Sunday, February 24, 2008

Millie's Next Step

I had a loose plan for training Millie. She's been living in the main sheep field, sans sheep, for the winter. She needed to burn off some of her puppy energy, get in touch with her guardian instincts, and spend time next door to the sheep, now locked in the smaller paddock. This has worked pretty well. Charlie goes in with her occasionally, and she's learned about patrolling fence lines, marking territory, and general good behaviors from him.

I had planned to put a smaller enclosure in her territory, but the portable fencing deal I made fell through, and that really needed to wait for better weather. She couldn't go in with the sheep until they lambed - no upsetting pregnant sheep allowed! So Millie has been mostly alone in a very large field, with sheep, goats, chickens, ducks and more to watch from a distance, and ravens to chase off close up.

Today as I was feeding and then getting set up to restore another shelter roof, I noticed a big white in with the sheep. I didn't remember putting Charlie in there. And while large, this dog was smaller than Charlie. Millie! She broke through the gate between fields, and was strolling around the sheep paddock. I watched from a distance as she checked the perimeter, sniffed the shelter, and did some digging for gophers. She was calm, the sheep were calm. All my new mammas are in a separate field now, so I thought I'd leave Millie while I was outside and keep an eye on her.
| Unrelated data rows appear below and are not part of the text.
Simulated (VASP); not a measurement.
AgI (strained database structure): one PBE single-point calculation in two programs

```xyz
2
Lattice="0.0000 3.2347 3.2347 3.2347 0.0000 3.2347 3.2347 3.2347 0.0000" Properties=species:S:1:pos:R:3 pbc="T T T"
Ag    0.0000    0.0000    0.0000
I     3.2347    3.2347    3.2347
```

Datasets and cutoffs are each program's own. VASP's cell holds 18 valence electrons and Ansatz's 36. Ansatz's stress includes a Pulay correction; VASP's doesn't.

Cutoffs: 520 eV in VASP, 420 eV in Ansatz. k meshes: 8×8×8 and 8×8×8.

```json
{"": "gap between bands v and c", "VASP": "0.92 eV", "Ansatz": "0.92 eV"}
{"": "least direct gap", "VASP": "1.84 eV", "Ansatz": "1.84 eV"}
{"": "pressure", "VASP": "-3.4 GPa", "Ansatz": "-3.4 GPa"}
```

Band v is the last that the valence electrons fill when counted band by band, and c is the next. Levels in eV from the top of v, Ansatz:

After a half hour or so I saw a white streak. Millie cornered a ram, and he was taking a stand. I calmly went into the field with a leash, merrily calling to Millie, saying "Leave it!" when she started being rambunctious, but mostly letting things play out. She did some chasing, but the ram kept stopping to take a stand. Millie let me walk up to her and clip on her leash. We then walked over to the group of sheep still lolling around the feeding area, sniff everyone, and slowly make our way back into her field.

I fixed the gate, played with Millie for awhile, and then got some really good food for Millie's lunch.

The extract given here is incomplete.